Humans have always been a weak link in cybersecurity strategies and now threats are bypassing systems and going straight for people.
Cyber criminals have a new target: your mind

It was January 2024 when a Hong Kong-based finance employee of a multinational got the email from the company’s chief financial officer in the UK. The CFO was talking about making confidential transactions, which seemed odd, but a video call would clarify the situation.

The call included several senior figures from the organization, so the Hong Kong worker went ahead with making 15 payments, totaling HK$200 million (about US$25.6 million), to five local bank accounts. It was only when they mentioned the transactions to head office that things unraveled.

The CFO had never asked for the transfers, it turned out. The people on the call were not even real. The whole affair had been set up by a cybercriminal.

“I believe the fraudster downloaded the videos in advance and then used artificial intelligence to add fake voices to use in the video conference,” police senior superintendent Baron Chan Shun-ching later told Radio Television Hong Kong.

Nor was this the only example of hackers using AI. The Hong Kong police had encountered at least 20 instances where machine learning had been used to create deepfakes and obtain money by deception, CNN reported. Experts say the trend is barely getting started.

“It is scaling,” reports information security expert Todd Wade. “Criminal gangs are putting up call centers around the world. They are running them like businesses. And they are growing.”

Already, says Luke Secrist, CEO of the ethical hacking firm BuddoBot, “The sophistication in types of attacks and types of technology to aid attacks is getting pretty hairy.”

Several factors are driving the evolution of these threats. One is that AI can be used to develop scams that bypass traditional defenses and go straight for the weakest link in any cybersecurity strategy: humans.

“Social engineering is taking a bigger and bigger part of this landscape,” says Nick Biasini, head of outreach at Cisco Talos. “You’re starting to see more and more threat actors that aren’t necessarily technically sophisticated, but are good at manipulating people,” he says.

“Because of that, they’ve become very successful. They have a lot of money. And when you have money, you can add a lot of sophistication.”

This sophistication is a second driver of AI-based threats. In the last year, advances in technology have progressed to a point where it is increasingly difficult to tell a deepfake from the real thing.

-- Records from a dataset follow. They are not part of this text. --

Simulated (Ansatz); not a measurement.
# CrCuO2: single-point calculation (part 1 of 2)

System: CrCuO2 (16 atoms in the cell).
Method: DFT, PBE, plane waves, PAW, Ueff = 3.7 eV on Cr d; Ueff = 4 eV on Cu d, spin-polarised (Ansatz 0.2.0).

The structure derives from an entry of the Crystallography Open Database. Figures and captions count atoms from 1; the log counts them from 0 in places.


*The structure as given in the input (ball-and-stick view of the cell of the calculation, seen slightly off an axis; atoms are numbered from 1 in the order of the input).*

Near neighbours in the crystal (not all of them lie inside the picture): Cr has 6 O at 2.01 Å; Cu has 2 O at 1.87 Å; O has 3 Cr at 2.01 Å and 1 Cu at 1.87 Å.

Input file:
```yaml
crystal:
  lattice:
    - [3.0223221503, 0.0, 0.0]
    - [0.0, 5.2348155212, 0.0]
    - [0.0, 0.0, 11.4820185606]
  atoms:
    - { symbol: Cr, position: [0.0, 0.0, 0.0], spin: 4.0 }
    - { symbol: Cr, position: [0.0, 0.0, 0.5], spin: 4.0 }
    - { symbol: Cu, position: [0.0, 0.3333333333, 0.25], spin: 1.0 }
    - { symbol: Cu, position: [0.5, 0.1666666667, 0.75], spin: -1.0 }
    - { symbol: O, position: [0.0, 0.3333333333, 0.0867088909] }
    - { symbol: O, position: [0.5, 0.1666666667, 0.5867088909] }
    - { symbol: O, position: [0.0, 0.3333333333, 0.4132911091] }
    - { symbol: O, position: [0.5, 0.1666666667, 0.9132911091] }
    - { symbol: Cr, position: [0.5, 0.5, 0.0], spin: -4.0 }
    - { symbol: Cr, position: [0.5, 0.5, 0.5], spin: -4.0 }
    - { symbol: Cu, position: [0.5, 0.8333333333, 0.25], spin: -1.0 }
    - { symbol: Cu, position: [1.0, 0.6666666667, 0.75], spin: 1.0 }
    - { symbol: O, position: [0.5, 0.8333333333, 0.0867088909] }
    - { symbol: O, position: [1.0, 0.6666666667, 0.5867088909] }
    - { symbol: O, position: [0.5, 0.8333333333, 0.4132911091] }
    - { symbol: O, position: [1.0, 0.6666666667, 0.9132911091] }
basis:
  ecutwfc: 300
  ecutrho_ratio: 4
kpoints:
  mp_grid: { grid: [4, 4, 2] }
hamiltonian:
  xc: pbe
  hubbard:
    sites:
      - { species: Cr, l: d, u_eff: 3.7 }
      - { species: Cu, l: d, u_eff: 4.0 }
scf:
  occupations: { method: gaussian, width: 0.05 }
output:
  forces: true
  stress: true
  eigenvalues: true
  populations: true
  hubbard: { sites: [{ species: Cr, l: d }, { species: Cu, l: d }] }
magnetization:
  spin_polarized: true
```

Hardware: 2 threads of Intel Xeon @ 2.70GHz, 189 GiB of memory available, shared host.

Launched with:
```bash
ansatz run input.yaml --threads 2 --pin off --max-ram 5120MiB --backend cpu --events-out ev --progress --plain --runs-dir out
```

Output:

While it used to be easy to spot a deepfake through strange speech patterns or oddly drawn hands, these problems are rapidly being overcome. Even more worryingly, AI can now create realistic deepfakes based on vanishingly small training sets.

“There’s a lot of call centers that will call just so they can record your voice,” says Secrist. “The phone calls that you get, with no answer—they’re trying to record you saying ‘Hello, who is this?’ They just need a snippet.”

According to cybersecurity expert Mark T. Hofmann, “Thirty seconds of raw material—voice or video—is now enough to create deepfake clones in a quality that even your wife, husband or children could not tell from you. Nobody is safe anymore.”

In many cases, a cybercriminal may not even need to call you up. Peoples’ social media feeds are full of audio and video material. Plus, “You also have this huge amount of data breaches happening,” says Wade.

“What people don’t realize is these data breaches can include your personal information, like your address, your phone number, email, social security number…. For social engineering attacks, they can use this information to credibly claim to be someone of authority.”

Once they have initiated a social engineering attack, cybercriminals play on mental weaknesses to get what they want. They could make you think your child has been kidnapped, for instance. Or that your job is on the line if you don’t do your boss a favor. 

There is not much that standard cyber defenses can do to prevent this. Hence, “when we talk about social engineering and deepfakes, the human firewall is more important than ever,” says Hofmann. “We need to inform people about new risks, without scaring them off.”

A good rule of thumb for the deepfake world is to be wary of any out-of-the-ordinary request, no matter who it seems to come from. Hofmann says families might like to agree on a code word to use over the phone in case of doubt.

In corporate environments, meanwhile, “asking security questions or calling back the real number is a good piece of advice,” says Hofmann. “They can steal your voice, but they can’t steal your knowledge.”

Biasini agrees that knowledge is the best way to defeat the deepfake threat, at least until authentication technology finds a way of distinguishing real identities from fake ones. “When we find this type of activity, we’re going to make sure that it gets exposed,” he says.

“One of most important things you can do is bring this knowledge to the masses, because not everybody is aware of these types of threats.”